It works on the principle of light reflection through a core composed of glass or plastic. The cladding surrounds the core, and the cladding is a less thick glass or plastic covering. It finds use in large-volume data transfer.
It is possible for the cable to be unidirectional or bidirectional.

Advantages and Disadvantages of optical fibre cable:

i. Advantages:

• Does not rust or corrode since there is no metal.
• Can transmit data at very high speed.
• Supports high bandwidth.
• There is less signal attenuation.
• Resistance to electromagnetic interference.

ii. Disadvantages:

• Installing and maintaining it is difficult.
• Fragile and expensive.

iii. Elements of optical fiber cable:

• Core: The core of an optical fiber is a small strand of glass or plastic. A core is the part of the fibre that transmits light. The amount of light transferred into the fibre depends upon the area of the core.
• Cladding: Cladding refers to the concentric layer of glass. The primary function of the cladding is to produce a lower refractive index at the core interface, causing reflection within the core and allowing light waves to pass through the fibre.
• Jacket: A jacket is a type of protective layer made of plastic. The primary function of a jacket is to retain fibre strength, absorb stress, and provide further fibre protection.
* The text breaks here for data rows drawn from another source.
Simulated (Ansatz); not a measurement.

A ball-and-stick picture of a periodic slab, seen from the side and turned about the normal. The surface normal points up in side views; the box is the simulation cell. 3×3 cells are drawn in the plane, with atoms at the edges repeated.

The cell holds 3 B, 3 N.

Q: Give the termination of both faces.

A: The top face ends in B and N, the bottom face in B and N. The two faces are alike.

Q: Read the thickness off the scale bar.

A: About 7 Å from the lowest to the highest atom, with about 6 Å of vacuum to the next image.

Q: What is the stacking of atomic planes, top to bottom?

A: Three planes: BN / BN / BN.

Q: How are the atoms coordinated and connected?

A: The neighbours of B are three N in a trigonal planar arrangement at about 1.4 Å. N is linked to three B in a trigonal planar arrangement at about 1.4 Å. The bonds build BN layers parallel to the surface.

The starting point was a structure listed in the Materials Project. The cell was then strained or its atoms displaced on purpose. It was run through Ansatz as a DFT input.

Applications of Fibre Optic cables:

• Backbone Networks
• Some local area networks and cable networks.

d. Stripline cable:

It is also known as a waveguide and it transmits high-frequency waves using a conducting substance.
This conductive substance is placed between two ground plane layers that are often short-circuited to offer EMI immunity.

e. Microstripline cable:

A dielectric layer separates the conducting material from the ground plane in this case.

f. Power Lines:

Layer-1 (Physical Layer) technology that uses power cables to transmit data signals is known as power line communication (PLC). Modulated data is sent over the cables in a PLC. The data is de-modulated and interpreted by the receiver on the other end.

g. Magnetic Media:

Even before networking, one of the most convenient ways to transfer data from one computer to another was to save it on storage media and physically transfer it from one station to another. Magnetic media is useful when the amount of data to be transferred is very large.

2. Unguided Transmission Media:

Electromagnetic signals can also be transmitted without the use of a physical medium. These are also known as wireless or unbounded transmission media.

Some properties of unguided media are:

• Less secure than guided media.
• Used for longer distances.

Types of  UnGuided Transmission Media:

a. Infrared:

When there is a need for very short-range communication, infrared waves are used. However, they fail to penetrate any walls/obstacles in the way of the signal.

The frequency ranges from 300 GHz to 400 THz.

Characteristics of infrared transmission:

• It has a large bandwidth, thus the data rate will be quite high.
• Infrared waves are unable to permeate the walls. As a result, infrared communication in one room cannot be disrupted by surrounding rooms.
• Infrared communication is more secure and also causes less interference.
• Outside the building, infrared communication is unreliable because the sun’s rays interfere with the infrared radiation.

Advantages:

• Cost-effective and cheap.
• Large bandwidth.
• Easy to install.
• Can be operated without any licence.

Disadvantages:

• Cannot cross barriers.
• Long-range communication is not possible.

Applications:

• Short-range communication
• Communication between keyboards, PCs and mouse.

b. Radio waves:

Very commonly used and very simple to generate. These types of waves can pass through obstacles easily. Two antennas are used, one for the transmitting station and one for the receiving station (these antennas need not be aligned).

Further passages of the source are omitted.